Yet it was just the thing for some other Republicans, chief among them South Carolina senator Lindsey Graham, who wasted no time getting in front of news cameras: “When [an investigation is] about Trump,” Graham said, claiming to describe the Democrats’ approach to impeachment, “who cares about the process, so long as you get him. So yeah, this is a lynching.” In case anyone wasn’t clear, Graham also said, “This is a lynching in every sense,” and later told Bob Costa, “If [the word] lynching bothers you, I’m sorry … it’s literally a political lynching.”

The willingness to abuse power and then protect one’s power by casting oneself as abused, via a fantasy of victimhood, surely has a lengthy history, but has become a particular hallmark of the post-Obama political era. The inversion of vulnerability so that it applies — nonsensically, ahistorically, yes, but too often, persuasively — to the least vulnerable is pervasive and effective. Those who were lynched were, definitionally, powerless. This makes it both particularly rich and particularly potent imagery for the powerful. It enables them to appropriate one of the only tools available to the powerless: the moral claim to a tale of injustice. Often, and often more subtly than how it unfolded on Tuesday, we are seduced by those with the loudest voices into seeing them — the most mighty — as the most mistreated.

Trump and Graham are not even the first politicians this year to compare the experience of public censure in response to alleged abuses to being lynched. Virginia’s lieutenant governor Justin Fairfax, a Democrat who in 2019 was accused on the record by two women of sexual assault, gave a speech in front of the Virginia State Senate in February in which he compared himself to a lynching victim. And it’s not just elected officials. In 2018, the musician R. Kelly, who has since been indicted on ten counts of aggravated criminal sexual abuse against minors, claimed that the Time’s Up Women of Color Branch, which was then advocating a boycott of his music, was tantamount to the “attempted public lynching of a black man who has made extraordinary contributions to our culture.” That “public lynching” is the same language that Bill Cosby’s publicist used about his conviction on sexual-assault charges in 2018; Cosby’s wife, Camille, wrote a three-page statement comparing her husband’s treatment to lynching. And one of the most famous uses of the lynching metaphor as defense of power came from Supreme Court Justice Clarence Thomas, who asserted in 1991 that the accusations of sexual harassment made against him by Anita Hill (and corroborated by three other women who were not asked to testify at his Judiciary Committee hearing) constituted a “high-tech lynching.”

Thomas, Cosby, Kelly, and Fairfax’s use of the lynching comparison is different than Trump’s; they are black men, recognizing in the metaphor its very real history, in which (mostly fantasized or invented) claims of sexual aggressions against white women were used to justify the torture and murder of black men. These men deployed the analogy in the face of multiple, credible allegations lodged against them, strategically using the history of racist violence as a shield, while in all cases except Cosby’s, these men’s accusers were primarily black women. (This is crucial, as Salamishah Tillet has argued, citing the journalist and anti-lynching activist Ida B. Wells, because while white women’s sexual violability has too often been used as the justification for racist violence, the very real sexual violence done to black women has just as often gone not only unpunished, but unnoticed).

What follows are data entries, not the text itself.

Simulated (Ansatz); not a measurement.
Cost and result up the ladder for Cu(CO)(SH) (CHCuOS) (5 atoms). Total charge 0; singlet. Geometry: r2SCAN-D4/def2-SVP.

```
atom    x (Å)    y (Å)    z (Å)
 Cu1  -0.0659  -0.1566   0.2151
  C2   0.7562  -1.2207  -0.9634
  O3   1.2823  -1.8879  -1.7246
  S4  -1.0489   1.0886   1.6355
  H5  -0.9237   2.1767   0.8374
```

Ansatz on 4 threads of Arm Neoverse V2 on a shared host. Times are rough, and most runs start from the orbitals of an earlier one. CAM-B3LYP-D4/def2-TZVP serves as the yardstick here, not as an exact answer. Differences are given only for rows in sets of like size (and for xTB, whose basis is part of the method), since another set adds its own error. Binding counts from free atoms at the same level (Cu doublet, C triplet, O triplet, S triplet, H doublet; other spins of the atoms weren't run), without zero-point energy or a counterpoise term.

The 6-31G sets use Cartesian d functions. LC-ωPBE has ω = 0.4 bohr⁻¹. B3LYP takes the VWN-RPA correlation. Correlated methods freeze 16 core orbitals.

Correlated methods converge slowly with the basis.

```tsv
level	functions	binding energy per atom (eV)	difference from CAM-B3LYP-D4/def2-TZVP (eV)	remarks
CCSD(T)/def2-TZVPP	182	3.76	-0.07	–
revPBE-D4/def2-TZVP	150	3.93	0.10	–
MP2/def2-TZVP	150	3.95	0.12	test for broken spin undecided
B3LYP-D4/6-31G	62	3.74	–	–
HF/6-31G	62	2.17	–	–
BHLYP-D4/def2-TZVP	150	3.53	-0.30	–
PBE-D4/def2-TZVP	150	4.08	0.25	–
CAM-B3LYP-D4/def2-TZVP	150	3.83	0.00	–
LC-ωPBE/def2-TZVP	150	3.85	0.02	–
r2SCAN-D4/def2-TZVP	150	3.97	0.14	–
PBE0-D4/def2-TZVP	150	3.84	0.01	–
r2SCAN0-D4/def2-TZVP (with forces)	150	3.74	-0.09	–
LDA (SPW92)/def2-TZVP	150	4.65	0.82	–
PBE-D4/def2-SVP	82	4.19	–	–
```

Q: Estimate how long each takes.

None of this particular subtext applies to either Donald Trump or Lindsey Graham, both of whom are white men. Nor does it apply to the many lawmakers, including current Democratic presidential candidate Joe Biden, who defended Bill Clinton during his 1998 impeachment proceedings by comparing that inquiry to a lynching (a “partisan lynching,” was Biden’s phrase). What they all have in common is a readiness to turn to a metaphor that erases their power, when charged with abusing it, and presents them instead as the real victims of injustice.

Trump has repeatedly called the investigations into him — by special counsel Robert Mueller and now House oversight panels — a “witch hunt,” and Trump’s private counsel Rudy Giuliani tweeted that “Even Salem witch trials didn’t use anonymous testimony.” The reference to a period of 17th-century violence in Salem, Massachusetts, carries far less historical weight than the callback to lynching — a widespread practice that was common for decades and arguably extends to this day. But it relies on the same strategy: the pretense of defenselessness against a mob. Giuliani, appearing on Fox News with Laura Ingraham, would double down on his preposterous witch-trial assertion, telling her that the women and men accused of sorcery in 1692 Salem “had more rights” than President Donald Trump in 2019. (For what it’s worth, many of the women and men who were imprisoned, tortured, and killed in the 17th century were convicted based on “spectral evidence,” i.e., the testimony of spirits who appeared to random people sitting in the courtroom.)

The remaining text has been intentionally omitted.